Thank you.
Basically, there is a bit of research asking police officers, prosecutors, judges, and others whether they feel that in their opinion the program has assisted in the development of a proof or a condition, or whatever. The evidence that you would be looking for really requires some kind of contact with the witnesses, and the whole purpose of the program is to deny people access to those witnesses.
So usually this is being done either through vetting a researcher or research team through a very stringent process to make sure you're not exposing witnesses, and that's complicated, but possible. It has been done. The second one is to function and to ask your questions of the witnesses through their handlers or through the people responsible for their protection.
I do know, for instance, that there was a questionnaire that was given to some of the witnesses in the current RCMP witness protection program as part of the work of the commission of inquiry into the Air India incident. So it is possible to do so and it is possible to get information from them. I believe the methodology in that particular case was that questions were developed by the commission's counsel. The questions were vetted, discussed with the RCMP officials responsible for the program, and then they basically administered the questionnaire, if you would call it that, to the witnesses.

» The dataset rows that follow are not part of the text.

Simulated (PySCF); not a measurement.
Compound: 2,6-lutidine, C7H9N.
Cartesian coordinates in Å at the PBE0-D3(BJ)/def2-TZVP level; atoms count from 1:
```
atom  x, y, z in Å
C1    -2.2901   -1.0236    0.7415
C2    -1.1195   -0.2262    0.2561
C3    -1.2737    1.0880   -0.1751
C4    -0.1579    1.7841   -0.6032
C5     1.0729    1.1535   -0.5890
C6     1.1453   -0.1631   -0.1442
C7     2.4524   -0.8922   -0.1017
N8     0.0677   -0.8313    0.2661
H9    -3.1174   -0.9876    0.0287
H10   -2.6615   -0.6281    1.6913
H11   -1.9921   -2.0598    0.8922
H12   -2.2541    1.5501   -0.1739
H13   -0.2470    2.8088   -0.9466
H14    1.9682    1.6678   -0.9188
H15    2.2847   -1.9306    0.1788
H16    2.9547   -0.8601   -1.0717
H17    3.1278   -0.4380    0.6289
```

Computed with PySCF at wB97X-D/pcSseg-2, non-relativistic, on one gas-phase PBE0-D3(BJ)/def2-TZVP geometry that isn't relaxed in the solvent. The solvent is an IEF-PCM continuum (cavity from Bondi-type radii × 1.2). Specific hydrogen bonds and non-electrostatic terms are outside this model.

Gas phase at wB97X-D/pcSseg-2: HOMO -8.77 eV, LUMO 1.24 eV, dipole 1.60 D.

I do not know whether the findings have yet been made public by the commission. I presume it will be part of its report. So it's possible. Even in Canada, it's possible.
The normal reaction you get in all countries, and I think to a certain extent in Canada, when you ask whether you can do this kind of research...the first response is, “No, we cannot do it, it's too secret, it's too difficult. You have to protect the witnesses. There are no methodological ways of doing it.” That's not true. It's not because it's a program that requires a high level of security that it's not possible to do some research. That's what I mean by using the word “transparency” here and there in my report to you.